Sexy. That elusive adjective. The feeder of all sexual insecurities. The mythologising force which describes not the sexual act but keeps us all alert in the haziness of its mirage. Vanessa Kisuule’s one-woman show debunks and satirises the received projections and anxieties associated with that word, felt by women from early adolescence through to adult life. Sexy is about the individual women swimming amidst the disparate models of sexiness handed down to her, men’s approval or denial of her body and staying afloat while sensing a growing disconnect between herself and these encircling idealisations. It is not so much a dramatic monologue as it is a mise-en-scene of a teenage girl’s bedroom: the audience is recast as the mirror and the stage lights the hairbrush. Cue provocative dancing, twirling and pirouetting and flesh-slapping alongside lip-syncing and a comic, honest commentary. It would be difficult not to empathise with such run-throughs of anxious narcissism and to become absorbed in some of Kisuule’s personal experiences, even for the straight white men in the audience.
Loosely adopting an autobiographical narrative, Kisuule weaves together a performance built around her body movements, her lingerie attire, anecdotal monologues, spoken word poetry, a film projector and her own occasional voice overs. The result is a show which takes the audience through different idealisations and fetishisations of femininity, from the projections of Marilyn on the silver screen to Kissule’s own re-enactment of Sir-Mix-A-Lot’s “Baby Got Back”. During the latter, she sings a large chunk of the song without any music and then has bits of the music play-and-replay over her resolutely immobile body, thereby regaining agency over a male (and generic) fantasy of black women’s ‘big butts’ and their rhythmic dancing.
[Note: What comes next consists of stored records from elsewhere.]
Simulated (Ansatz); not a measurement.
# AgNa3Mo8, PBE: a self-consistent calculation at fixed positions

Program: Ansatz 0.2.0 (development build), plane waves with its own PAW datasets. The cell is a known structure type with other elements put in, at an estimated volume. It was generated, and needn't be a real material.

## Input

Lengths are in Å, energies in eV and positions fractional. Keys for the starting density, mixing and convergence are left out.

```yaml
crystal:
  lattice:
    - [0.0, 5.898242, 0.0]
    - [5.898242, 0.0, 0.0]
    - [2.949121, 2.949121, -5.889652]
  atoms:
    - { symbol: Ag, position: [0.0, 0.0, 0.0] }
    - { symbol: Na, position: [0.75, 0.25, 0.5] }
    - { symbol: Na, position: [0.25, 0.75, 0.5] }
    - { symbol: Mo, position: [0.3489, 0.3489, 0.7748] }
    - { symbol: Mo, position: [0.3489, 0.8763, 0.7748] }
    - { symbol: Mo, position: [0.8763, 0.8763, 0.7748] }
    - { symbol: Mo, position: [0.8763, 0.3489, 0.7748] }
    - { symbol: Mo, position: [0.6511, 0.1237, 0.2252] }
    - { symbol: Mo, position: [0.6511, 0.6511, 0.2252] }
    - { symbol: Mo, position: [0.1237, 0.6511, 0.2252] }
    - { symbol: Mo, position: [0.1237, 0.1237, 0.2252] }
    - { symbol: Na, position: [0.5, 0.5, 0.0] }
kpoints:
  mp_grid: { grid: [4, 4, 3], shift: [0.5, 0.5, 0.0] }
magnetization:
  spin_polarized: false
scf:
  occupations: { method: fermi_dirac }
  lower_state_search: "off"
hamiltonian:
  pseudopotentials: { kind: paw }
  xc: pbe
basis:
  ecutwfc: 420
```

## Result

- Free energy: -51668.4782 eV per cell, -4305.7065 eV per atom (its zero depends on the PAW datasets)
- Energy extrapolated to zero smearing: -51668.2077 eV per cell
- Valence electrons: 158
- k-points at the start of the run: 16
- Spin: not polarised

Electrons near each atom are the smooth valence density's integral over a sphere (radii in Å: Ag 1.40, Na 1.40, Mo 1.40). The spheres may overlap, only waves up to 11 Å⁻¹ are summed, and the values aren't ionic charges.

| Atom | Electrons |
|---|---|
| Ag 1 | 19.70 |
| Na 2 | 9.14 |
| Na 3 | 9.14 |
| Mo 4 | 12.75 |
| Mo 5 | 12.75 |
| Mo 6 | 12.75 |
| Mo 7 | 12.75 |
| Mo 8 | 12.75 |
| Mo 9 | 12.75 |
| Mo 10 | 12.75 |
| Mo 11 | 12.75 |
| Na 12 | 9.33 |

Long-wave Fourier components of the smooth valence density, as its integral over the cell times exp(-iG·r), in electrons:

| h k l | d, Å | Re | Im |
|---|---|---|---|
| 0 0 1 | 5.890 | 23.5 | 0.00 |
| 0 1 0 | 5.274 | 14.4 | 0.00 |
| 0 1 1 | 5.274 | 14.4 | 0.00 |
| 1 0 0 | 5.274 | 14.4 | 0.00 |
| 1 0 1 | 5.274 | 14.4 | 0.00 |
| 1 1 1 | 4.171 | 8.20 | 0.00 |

While the first half of the show centres on the various images and notions of womanhood the female individual should emulate, the second half sees a much more genuine, expressive side to Kisuule emerge: here, in her capacity as a consummate spoken word poet, she directly addresses and sets out the alarming instances of prejudice and the multi-faceted setbacks faced by women of colour in a white patriarchal world. If the initial skits about sexy women ‘getting stuff’ that most are denied get a bit trivial, then, the more intimate ruminations about masculine power, the
systems of racial oppression and the denouement of taking someone home from a club are well worth the wait.
A strip show turned on its head. A multimedia monologue. An in-depth exploration into sexiness. Vanessa Kisuule’s Sexy is an ambitious, funny and thought-provoking performance on all that hangs over sex, the female body and seeking oneself out amongst stereotypical projections. If you find yourself in dealings with any one of these things, you should head down to CPT to check it out.